Ah, life.  It is fascinating.  Life stories are fascinating.  Sometimes, putting aside a writer’s manuscripts and looking at their “mundane”, real world life proves to be as fascinating as the stories they tell.

Take Edgar Allan Poe.  I’ve read Poe, who hasn’t?  I’ve enjoyed “The Raven” and “The Tell-TaleEAP side Heart”, and appreciated that he took American literature on a dark and thrilling cant.  But it wasn’t until a friend pointed out that a new bronze statue of Poe had been erected in Boston, the place of his birth, that I began to reintroduce myself to his works, and find out more about the man who sits in such a solid niche of our literary history.

The statue is compelling; the story it tells in attitude – and placement – even more so.

It took Boston over 200 years to erect a statue of Poe.  Why?  Because he really didn’t like the place.  Yes, he was born there, in 1809 to Eliza and David Poe, two actors who had moved to Boston in 1807 with their performing troupe (there is even speculation that Edgar’s name came from the Shakespearean play they were performing at the time of his birth).  He had an older brother (William Henry, known by “Henry”, who was born shortly after the Poe’s settled in Boston) and a sister, Rosalie, who was one year younger than Edgar.

However, the family was in turmoil.  It’s strongly believed that Rosalie was only a half sister to little Eddy (his mother’s name for him), as David Poe abandoned the family about the time that Rosalie would have been conceived.  Poor Eliza Poe died of consumption (tuberculosis) in 1811, shortly after her daughter’s birth, leaving three small orphans in the wake of a shattered life.
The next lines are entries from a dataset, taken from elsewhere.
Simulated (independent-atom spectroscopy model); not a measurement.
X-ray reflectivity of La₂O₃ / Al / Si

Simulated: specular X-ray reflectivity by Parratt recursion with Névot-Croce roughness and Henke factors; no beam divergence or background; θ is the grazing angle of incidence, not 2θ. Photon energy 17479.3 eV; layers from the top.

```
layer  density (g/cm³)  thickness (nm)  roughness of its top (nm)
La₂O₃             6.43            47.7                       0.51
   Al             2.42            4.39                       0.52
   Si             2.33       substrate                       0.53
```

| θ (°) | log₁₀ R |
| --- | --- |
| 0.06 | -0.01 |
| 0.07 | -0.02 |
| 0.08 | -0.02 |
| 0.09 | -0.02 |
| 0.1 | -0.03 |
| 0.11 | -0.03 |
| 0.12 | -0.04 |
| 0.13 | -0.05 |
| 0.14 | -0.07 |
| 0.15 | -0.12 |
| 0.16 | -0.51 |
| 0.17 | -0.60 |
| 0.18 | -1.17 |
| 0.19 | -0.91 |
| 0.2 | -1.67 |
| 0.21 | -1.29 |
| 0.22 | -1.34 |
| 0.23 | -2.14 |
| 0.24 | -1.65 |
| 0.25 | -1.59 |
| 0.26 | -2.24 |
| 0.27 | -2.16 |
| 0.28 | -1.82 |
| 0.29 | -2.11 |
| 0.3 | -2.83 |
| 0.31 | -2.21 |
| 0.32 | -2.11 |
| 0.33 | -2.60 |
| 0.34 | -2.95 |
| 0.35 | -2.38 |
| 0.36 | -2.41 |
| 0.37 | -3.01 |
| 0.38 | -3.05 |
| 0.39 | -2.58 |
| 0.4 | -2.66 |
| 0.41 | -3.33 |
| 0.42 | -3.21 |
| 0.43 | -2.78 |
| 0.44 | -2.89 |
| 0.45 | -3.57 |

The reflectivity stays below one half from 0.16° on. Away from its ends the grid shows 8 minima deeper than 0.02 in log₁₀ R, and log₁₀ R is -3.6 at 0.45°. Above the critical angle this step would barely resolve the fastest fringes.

The children were split up: four-year-old Henry went to live with his grandparents in Baltimore, and Edgar and Rosalie were sent to stay with separate families in Richmond, Virginia.  The siblings did remain in contact throughout their lives, and Henry, also a writer, was greatly influenced by his younger brother.  Sadly, Henry drank heavily and that most likely contributed to his death of tuberculosis at age 24 (in the same room and possibly even in the same bed that he shared with Edgar).  Equally tragic was the life of little Rosalie.  For reasons unknown (but speculated to be due to lack of proper care) she grew up to be a waif of a child, never “progressing beyond the developmental age of twelve” (according to historians at the Poe Museum).  Although she outlived both her brothers by many years, dying at age 68 (after decades of poverty, existing solely on the charity of others), she often said of herself that she felt “but half alive”.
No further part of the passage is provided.